With ‘rigour’ I am referring to artistic and practical precision and mastery of the craft, the trained eye, sensory perception, sense of space. This blends harmoniously with the concept of continuity, which denotes the broad notion of cultural, spatial and historical contexts and the development of the concept of ‘building upon’ or weiterbauen.
The third concept, ‘appropriation’, does not feature as a title in 9H, but in my view it forms a logical and desirable extension. Appropriation can take many forms. It denotes the guidance provided by architecture, those elements that people want to embrace in making spaces, buildings or neighbourhoods their own. It is about interest in people, about generosity and appropriateness. And about looking at the profession from different perspectives. As an architect you are present and absent at the same time. You ensure that not only the residents and other users but also the materials, the light, the texture, the rhythm and certainly also the plants outside achieve full potential. You ensure that residents, visitors and all other users feel at home, unimpeded by the architect’s wilfulness. You design very consciously and precisely, but in your decisions you consider the undesigned, the existing, the changeable, the natural, and all predicted and unpredicted later additions and disruptions. In landscape design they call that ‘borrowed scenery’, by which the surrounding landscape becomes part of the design. This attitude should not be confused with modesty. Instead, it concerns the ability to observe and the empathy needed to draw conclusions from what has been observed. To achieve that you need to display care, an interest in people and nature, in precision and craftsmanship. And if there is craftsmanship, then architecture has the potential to both serve people and be poetic.
Appropriation: the designed and undesigned
A good example of an appropriated space in our work is the enclosed garden of the Parkhof residential care facility in Machelen (Belgium). A wide gallery encircles a large garden designed as an ‘artwork’ in collaboration with the artist Rudy Luijters and garden and landscape architect Arne Deruyter. Thanks to the many volunteer gardeners, it can assume different guises all the time. There are bird’s nests, chickens, wooden play equipment, an ancient stone water tank found somewhere, unorthodox vegetation, a pétanque court, strawberry bushes and an old sweet chestnut. The walkway has the character of a cloister, and the garden feels like an appropriated outdoor room with the gallery as its wainscot. Here you can take shelter from the rain or sun. The gallery literally offers guidance, for a daily stroll, to observe guests, residents, animals and plants. The garden complements the architecture, provides relief and compensation. The undesigned stands alongside the designed; the spontaneous opposite the specific; the changeable and temporary opposite the permanent.

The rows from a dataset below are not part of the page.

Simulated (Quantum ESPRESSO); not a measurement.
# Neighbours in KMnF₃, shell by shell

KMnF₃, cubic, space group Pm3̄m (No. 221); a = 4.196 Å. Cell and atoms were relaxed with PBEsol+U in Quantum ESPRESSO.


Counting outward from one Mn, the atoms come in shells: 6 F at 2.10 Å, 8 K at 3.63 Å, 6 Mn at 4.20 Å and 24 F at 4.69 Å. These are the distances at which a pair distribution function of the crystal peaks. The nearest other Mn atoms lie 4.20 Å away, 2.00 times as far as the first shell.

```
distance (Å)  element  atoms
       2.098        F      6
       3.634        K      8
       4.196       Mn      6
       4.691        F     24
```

In the Predikheren, the city library in Mechelen for which we restored the ruins of a baroque monastery after years standing empty, these guiding elements include, among many other things, timber panelling that turns up throughout the building in various guises – as wainscot, bench, worktable, closet and rostrum. The panelling makes the walls warm and agreeable to the touch, gives the spaces a pleasant acoustic quality, provides a place for electricity and light and, above all, mediates between the building and the people who want to use it. As a result, the building shows all its facets and reveals all its irregularities and scars. Here, too, it is about the relationship between that which is designed and what already existed. The colourful ruin is framed, placed on a pedestal, prepared for appropriation, and only then can it come to life.
These examples constitute an appeal for an architecture that reflects on its core tasks. In the words of Andreas Hild, architecture belongs to the world of buildings and not to the world of things or objects. Architecture facilitates, frames and supports, and it can therefore only be understood through its relationship with the other. Objects, however, stand alone. Good buildings line streets and squares, create settings for people and encounters, provide dignity from within. Most of all, good buildings can be experienced at full scale. As architects, we do not build objects but spaces; we position benches, literally and figuratively. As architects, we do not stand on the stage; we build the stage that others must appropriate.
Innovation and craftsmanship
“To all the professors who belong to a different generation of ours: this world moves so fast! Put pride, your stupid studies of past things, your tastes, your beliefs aside! The mistakes of the past are leading us to destruction! (…) People used to tell us to look to the past to avoid the same mistakes in the future, but I say: let’s look to the future, to avoid the mistakes of the past!” (source: archicage.com)
This citation is representative of the voice of a young generation of architects at a time that many see as a turning point. It is normal and worthwhile for each new generation to think that it can, and must, do things better and differently to the previous one. Even so, I think that now is precisely the right time to reflect on architecture as a discipline. I see this not as a look backwards but forwards. The Hansaviertel district in Berlin, where Aalto’s residential building is located, was created within the framework of the Interbau ’57 building exhibition and, at the time, was the ultimate model for future building. Stacked apartments set in green surroundings with contemporary materials and compact floor plans were promoted as an optimistic alternative to the reconstruction of the bombed city. A differentiated, natural landscape design supported an urban plan that broke with pre-war traditions. Aalto’s building embraces the surrounding landscape. In contrast to the numerous blocks of flats from the decades that followed, which were built according to comparable premises, Aalto’s building is still highly valued. More than anybody else, he proved capable of combining the radically innovative agenda of the time with attention for appropriation.
I would like it if we, like Aalto, could connect a contemporary innovative agenda to craftsmanship and appropriation. That we could start to see architecture once again as building, and that we ask ourselves what buildings must do – and not do –and what distinguishes them from objects. I am convinced that the fundamental transition into a genuinely sustainable, future-proof architecture, which we now face, calls for more than the substitution of concrete with wood or hemp, and the construction of jaw-dropping objects. Let us once again look at buildings and our role as designers of them. Let us ask ourselves why there are buildings that remain good for fifty years or longer, and what makes us want to continue living in these buildings. Let us once again see architecture as an art that concerns the making of good spaces and living environments, and let us learn to value it again as both an innovative yet slow discipline that serves the purpose of empowering everybody to appropriate a piece of the world.